It was a flashback to summer this past week, with warm temperatures and southerly winds better suited for August or July. The weather phenomenon appears to be short lived, with cooler temperatures returning this week.
If you have any doubts about what is coming soon, the Minnesota Wild professional hockey team is already in camp and playing preseason games.
Surface water temperatures were temporarily on the rise again when air temperatures returned to the 70s and low 80s for a few days. Most lakes are entering the new week with surface water temperatures back around 60 degrees.
The fish have already got the message, they know winter is coming and they are starting to establish their fall patterns, despite the uptick in water temperatures.
Many walleye anglers have switched back to jigs and minnows, although live bait rigs with leeches, nightcrawlers and larger minnows will also catch walleyes on most lakes.
The days with anglers covering water with bottom bouncers and spinner rigs are done for the season. Anglers need to slow down their presentations for most species when the water temperatures cool down in the fall.
Northern pike and muskies can be the notable exceptions for speed in the fall, although anglers often use large jerk baits, glide baits or large crankbaits late in the season, which are usually fished slower than bucktails or speed trolling.
Anglers fishing for crappies and sunfish often go vertical in the fall. Many anglers fish off the sides of the boat, trying to get small baits to fish suspended in deep water.
Tungsten jigs keep their small size profile and fish heavier than lead. They are a good option for anglers trying to get smaller baits to panfish in deep water in the fall.
Walleye anglers will also go vertical in the fall, especially when fishing with winter type lures like jigging minnows and jigging spoons.
Most anglers fish jigging minnows without bait, while putting a minnow head, a piece of nightcrawler or leech on the hook usually works better when using jigging spoons.
Even when slowly sliding along the breakline for walleyes, many anglers want to keep their jigs and minnows close to the boat. This gives anglers more control of their jig and helps them get better hook sets in deep water.
Anglers often use ¼-, ⅜- or ½-ounce jigs for walleyes in the fall to help them stay in good contact with the bottom.
Anglers may need to switch to a medium action rod to better accommodate the heavier jigs. A mushy rod tip usually results in weak hook sets and lost fish.
Fishing crappies and sunfish in the fall is much like fishing them during the winter. It is extremely helpful to be able to see your bait and fish on sonar at the same time.
If you can see your bait on sonar, you can always be sure you are at the right depth. It also allows you to adjust your presentation and use your “closing move” when a fish gets close to your bait.

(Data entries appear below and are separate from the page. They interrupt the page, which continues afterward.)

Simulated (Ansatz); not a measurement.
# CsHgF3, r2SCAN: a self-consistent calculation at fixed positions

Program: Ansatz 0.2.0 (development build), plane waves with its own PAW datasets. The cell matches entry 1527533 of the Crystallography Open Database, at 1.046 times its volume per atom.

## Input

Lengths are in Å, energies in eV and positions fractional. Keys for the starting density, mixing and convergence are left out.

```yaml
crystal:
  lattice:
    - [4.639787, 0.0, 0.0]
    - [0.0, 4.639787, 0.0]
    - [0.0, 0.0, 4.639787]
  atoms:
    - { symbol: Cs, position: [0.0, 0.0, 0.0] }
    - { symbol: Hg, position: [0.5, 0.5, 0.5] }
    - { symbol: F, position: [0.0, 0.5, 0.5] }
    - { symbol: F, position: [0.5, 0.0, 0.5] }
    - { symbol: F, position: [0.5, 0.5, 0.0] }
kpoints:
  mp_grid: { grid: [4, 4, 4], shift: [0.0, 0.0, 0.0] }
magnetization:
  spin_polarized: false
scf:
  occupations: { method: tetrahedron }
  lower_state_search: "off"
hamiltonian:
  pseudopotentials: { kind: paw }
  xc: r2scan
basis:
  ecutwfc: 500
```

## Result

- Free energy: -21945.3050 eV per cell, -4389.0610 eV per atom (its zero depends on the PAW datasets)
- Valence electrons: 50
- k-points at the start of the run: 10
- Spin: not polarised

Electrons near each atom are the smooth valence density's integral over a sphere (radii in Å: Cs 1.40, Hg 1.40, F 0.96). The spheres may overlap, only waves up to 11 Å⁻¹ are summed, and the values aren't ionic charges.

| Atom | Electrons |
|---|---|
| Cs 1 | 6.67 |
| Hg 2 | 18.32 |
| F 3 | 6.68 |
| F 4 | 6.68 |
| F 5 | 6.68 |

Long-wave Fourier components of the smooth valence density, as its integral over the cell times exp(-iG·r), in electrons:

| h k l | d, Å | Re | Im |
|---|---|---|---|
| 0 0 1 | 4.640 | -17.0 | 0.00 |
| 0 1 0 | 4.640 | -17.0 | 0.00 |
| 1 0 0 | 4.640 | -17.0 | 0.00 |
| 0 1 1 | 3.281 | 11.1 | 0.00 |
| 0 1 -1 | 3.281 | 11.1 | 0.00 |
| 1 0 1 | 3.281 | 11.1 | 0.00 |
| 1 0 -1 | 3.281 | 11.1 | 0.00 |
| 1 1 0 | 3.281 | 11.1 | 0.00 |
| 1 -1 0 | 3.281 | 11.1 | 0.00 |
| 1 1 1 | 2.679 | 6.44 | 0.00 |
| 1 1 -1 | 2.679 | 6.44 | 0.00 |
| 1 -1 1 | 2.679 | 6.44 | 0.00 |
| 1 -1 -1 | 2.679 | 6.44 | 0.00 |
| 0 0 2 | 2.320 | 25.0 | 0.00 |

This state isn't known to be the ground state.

Perch are also very active during the fall. Perch like a variety of food choices, much like walleyes. The big perch seek out areas holding crayfish and minnows, which usually means gravel and rocks with a mixture of chara and other vegetation.
Most perch are shallow at this time of the year. Anglers will usually find other predators near the schools of perch, which usually results in a mixed bag of fish.
This is one of the best times of the year for muskies and big pike. They will follow the schools of tullibees and whitefish into the shallows as they get ready to spawn, which brings the suspended fish into the shallows in the fall.
Anglers can use lures that imitate tullibees and catch both big pike and muskies. Don’t be surprised if a big walleye or bass grabs your lure, everything likes bigger baits in the fall.